Why can't I celebrate teatime as I did over yonder? Why can't Americans take tea at 3 or 4 or 2 in the afternoon? Why why why!!??

Then it dawned on me. As I read Dalloway I met a character who despised Clarissa and everything that she stood for. Her name was Miss Killman. She took Clarissa's daughter Elizabeth (lovely name) shopping and dragged her in to tea as well. But she was so improper- she ate selfishly, eyeing up the cakes and reserving the best ones for herself that she might get more than she needed, taking no heed of the impropriety of such gestures. She ate slowly, almost gluttonously (if it weren't for the size of those tea cakes). That's when it dawned on me...tea time in America would be a miserable failure! Think of the women who would want three tea cakes and seven sandwiches and with the cheese on the side, no frosting please; free refills until six in the eveing, eight lumps of sugar per cup so that we would put Big Chief out in a week. Americans don't have the good posture and straight faces and the soft voices to create a proper environment in which to enjoy tea time. Everything here is overdone--- the more the merrier, the lower the cost, the more we buy- we are a consumer culture of ignorant, inappreciative spend-thrifts who don't understand "taking tea in the parlor" or stopping for "a spot at Josephine's".
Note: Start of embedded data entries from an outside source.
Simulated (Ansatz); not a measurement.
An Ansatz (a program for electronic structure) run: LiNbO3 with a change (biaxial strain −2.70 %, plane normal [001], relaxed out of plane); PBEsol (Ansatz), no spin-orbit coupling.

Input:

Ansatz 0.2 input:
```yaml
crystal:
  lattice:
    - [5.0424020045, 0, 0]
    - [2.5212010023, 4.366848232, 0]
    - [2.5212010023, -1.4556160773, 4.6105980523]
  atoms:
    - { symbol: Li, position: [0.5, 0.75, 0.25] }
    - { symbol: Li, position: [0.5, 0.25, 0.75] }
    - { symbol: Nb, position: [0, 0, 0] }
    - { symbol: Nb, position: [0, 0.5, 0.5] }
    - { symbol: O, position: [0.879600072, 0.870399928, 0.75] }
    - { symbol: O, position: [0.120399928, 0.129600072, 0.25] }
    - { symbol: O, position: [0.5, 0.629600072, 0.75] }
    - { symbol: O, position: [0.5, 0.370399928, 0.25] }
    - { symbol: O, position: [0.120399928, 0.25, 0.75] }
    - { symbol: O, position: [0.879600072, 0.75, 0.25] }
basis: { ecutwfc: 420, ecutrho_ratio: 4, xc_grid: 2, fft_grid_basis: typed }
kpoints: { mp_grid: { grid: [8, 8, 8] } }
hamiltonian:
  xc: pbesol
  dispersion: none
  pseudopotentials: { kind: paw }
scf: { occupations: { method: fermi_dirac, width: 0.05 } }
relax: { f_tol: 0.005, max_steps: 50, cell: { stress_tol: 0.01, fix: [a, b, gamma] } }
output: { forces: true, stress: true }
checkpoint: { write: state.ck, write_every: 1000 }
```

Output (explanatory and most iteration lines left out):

There are some really amazing things to be said about the culture of America (and I generalize grossly and entirely self-consciously)- I think there are wonderful things to be had...and in large quantities. We are so consumed with the big, the expansions, the fastest, the shortest route from here to there and IwillpayforitifIcan but youbetterdiscountitorelseyouare a capitalisticbastard and betternotexpectyourbusinesstolast- not in this town! Why then, can't we take thirty minutes out of the afternoon to enjoy a spot and a crumpet? Well- frankly most people wouldn't think it worth their time without a discount, a pile of food too large to consume or free refills.

Does this make us bad? No- just don't expect to see me taking my afternoon tea at the Starbucks down the way. I'll stick to the monstrous environ of my back porch for now--- until they lower the airfare to London that is.